I just bought the big bottle of Patron. It looks small. What have I done with my life?
Succeeded.
We should steal a little kid and go to Chucke Cheese
time to smoke my breakfast
The more I throw up, the more I am remembering exactly what I drank last night...in order.
No i dont need Magnum Condoms, that would be like putting MC Hammer pants on my dick
I'm cooking a can of baked beans on the baseboard heater. It is too early in the semester to be this poor.
I also have a full keg. I'm thinking about crashing a party, they can't get mad if I bring a keg of beer.
You know you have crossed to the dark side of marriage when a nap is more important than jacking off
I just fully woke up, never smoking that much weed again. I had stress dreams about your house being surrounded by a lake and we kept losing our cars in it.
Of course I fucked him. He's a professional beat boxer, his entire job is to do complicated shit with his tongue.
It's 10:15 on a Wednesday night and my dick is covered in pop rocks. How's your Wednesday going?

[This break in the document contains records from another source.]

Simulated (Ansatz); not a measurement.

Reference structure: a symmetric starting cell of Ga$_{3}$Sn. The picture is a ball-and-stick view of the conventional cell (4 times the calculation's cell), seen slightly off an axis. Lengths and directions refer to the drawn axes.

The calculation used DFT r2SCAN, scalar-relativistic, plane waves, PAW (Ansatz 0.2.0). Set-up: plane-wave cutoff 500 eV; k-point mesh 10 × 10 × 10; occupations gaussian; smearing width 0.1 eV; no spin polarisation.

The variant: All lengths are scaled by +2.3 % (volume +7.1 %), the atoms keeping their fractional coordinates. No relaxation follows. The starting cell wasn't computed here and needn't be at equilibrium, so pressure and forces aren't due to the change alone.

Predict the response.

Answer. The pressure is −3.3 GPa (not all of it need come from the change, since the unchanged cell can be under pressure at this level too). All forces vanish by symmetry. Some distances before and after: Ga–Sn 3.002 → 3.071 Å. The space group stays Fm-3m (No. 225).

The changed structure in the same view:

There is a drunken, assless white chick here at this bar wearing a shirt that says "REAL WOMEN TWERK FOR JESUS". I have officially had it with our generation.
she was puking nonstop out of the car window in the rain during our hour long drive back, we got lot of honks
I thought I came here to hook up, not for a Study Abroad 101 session
Do you know who these girls are? They're baking a cake, making chicken enchiladas, and bringing me beer everytime I finish one.